I am not sure if the above explanation is rigorous though.

Answer 1

There are several ways to prove that the tangent at $P$ bisects $\angle FPQ$ (see figure).

The simplest one is probably proving the converse (and I think this is also the proof hinted at in that comment): if line $PT$ is the bisector of $\angle FPQ$, then it touches the parabola only at $P$, all its other points being external to the parabola, and is thus tangent. This follows from a simple observation: if you take any point $P'\ne P$ on line $PT$ and its projection $H$ on the directrix, then $FP'=P'Q>P'H$ and $P'$ is then outside the parabola.

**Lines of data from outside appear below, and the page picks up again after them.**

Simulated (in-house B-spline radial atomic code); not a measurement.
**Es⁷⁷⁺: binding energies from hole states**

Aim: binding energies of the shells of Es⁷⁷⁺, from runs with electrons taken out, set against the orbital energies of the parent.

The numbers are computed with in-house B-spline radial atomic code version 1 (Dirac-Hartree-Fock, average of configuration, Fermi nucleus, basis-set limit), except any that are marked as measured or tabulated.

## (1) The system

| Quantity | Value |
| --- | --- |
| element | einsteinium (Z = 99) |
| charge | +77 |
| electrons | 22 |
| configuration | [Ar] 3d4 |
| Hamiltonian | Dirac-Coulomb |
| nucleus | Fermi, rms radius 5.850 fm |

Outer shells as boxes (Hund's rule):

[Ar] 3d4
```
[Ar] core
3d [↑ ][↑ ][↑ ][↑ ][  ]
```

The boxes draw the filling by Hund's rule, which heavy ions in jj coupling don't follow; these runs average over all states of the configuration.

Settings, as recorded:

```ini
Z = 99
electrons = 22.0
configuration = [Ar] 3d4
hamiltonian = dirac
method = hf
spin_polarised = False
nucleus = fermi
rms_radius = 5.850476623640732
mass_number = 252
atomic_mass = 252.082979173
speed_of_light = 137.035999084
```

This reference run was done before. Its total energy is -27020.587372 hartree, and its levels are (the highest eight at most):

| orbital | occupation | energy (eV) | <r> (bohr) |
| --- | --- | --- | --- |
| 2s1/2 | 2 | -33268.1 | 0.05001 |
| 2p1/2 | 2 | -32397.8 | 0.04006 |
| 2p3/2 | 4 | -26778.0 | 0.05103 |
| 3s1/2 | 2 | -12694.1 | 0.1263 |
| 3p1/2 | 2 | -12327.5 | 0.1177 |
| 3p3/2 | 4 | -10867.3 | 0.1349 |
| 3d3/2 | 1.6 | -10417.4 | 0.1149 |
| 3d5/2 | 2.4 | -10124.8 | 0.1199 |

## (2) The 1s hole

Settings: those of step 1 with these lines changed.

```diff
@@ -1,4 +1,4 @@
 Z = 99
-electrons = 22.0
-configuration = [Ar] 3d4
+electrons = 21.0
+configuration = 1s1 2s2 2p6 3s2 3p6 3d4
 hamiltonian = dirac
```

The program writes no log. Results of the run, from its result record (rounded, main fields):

Another way requires to prove as a lemma that $\angle PFK=90°$, where $K$ is the intersection of the tangent at $P$ with the directrix (and this is true for all conic sections, not only parabolas). From that it follows that $\triangle PFK\cong \triangle PQK$ and $PK$ is thus the bisector of $\angle FPQ$.

Answer 2

The parabola in the diagram from the linked page has the equation $ \ y = \frac{x^2}{4f} + f \ , $ with $ \ f \ $ being the distance from the vertex to the directrix on the $ \ x-$ axis. So the slope of the tangent line at $ \ P (x_0 , \frac{x_0^2}{4f} + f) \ $ is $ \ \frac{x_0}{2f} \ $ . The line through the focus $ \ F \ $ and the point $ \ P \ $ has the slope $$ \ \frac{[\frac{x_0^2}{4f} + f] - 2f}{x_0} \ = \ \frac{x_0}{4f} - \frac{f}{x_0} \ \ . $$ The tangent line then makes an angle $ \ \theta \ $ to the $ \ x-$ axis given by $ \ \tan \theta \ = \ \frac{x_0}{2f} \ ; $ this makes the angle $ \ \angle QPT \ = \ \phi \ = \ \theta - 90º \ \ , $ so $ \ \cot \phi \ = \ -\frac{x_0}{2f} \ \ . $

The line $ \ PF \ $ makes an angle $ \ \psi \ $ to the $ \ x-$ axis , so $ \ \angle QPF \ = \ \chi \ = \ \psi - 90º \ \ $ has $ \ \cot \chi \ = \ - \left[ \ \frac{x_0}{4f} - \frac{f}{x_0} \ \right] \ \ . $

The double-angle formula for cotangent is readily shown to be $$ \cot 2\alpha \ \ = \ \ \frac{\cot^2 \alpha \ - \ 1}{2 \ \cot \alpha} \ \ . $$ Applying this, we obtain $$ \cot 2\phi \ \ = \ \ \frac{\left( -\frac{x_0}{2f} \right)^2 \ - \ 1}{2 \ · \ \left( -\frac{x_0}{2f} \right)} \ \ = \ \ -\frac{f}{x_0} · \ \left[ \ \left( \frac{x_0}{2f} \right)^2 \ - \ 1 \ \right] \ \ = \ \ \frac{f}{x_0} \ - \ \frac{x_0}{4f} \ \ = \ \ \cot \chi \ . $$

Hence, the tangent line $ \ PT \ $ bisects the angle $ \ \angle QPF \ \ . $ [Sorry that it's not a purely geometric argument...]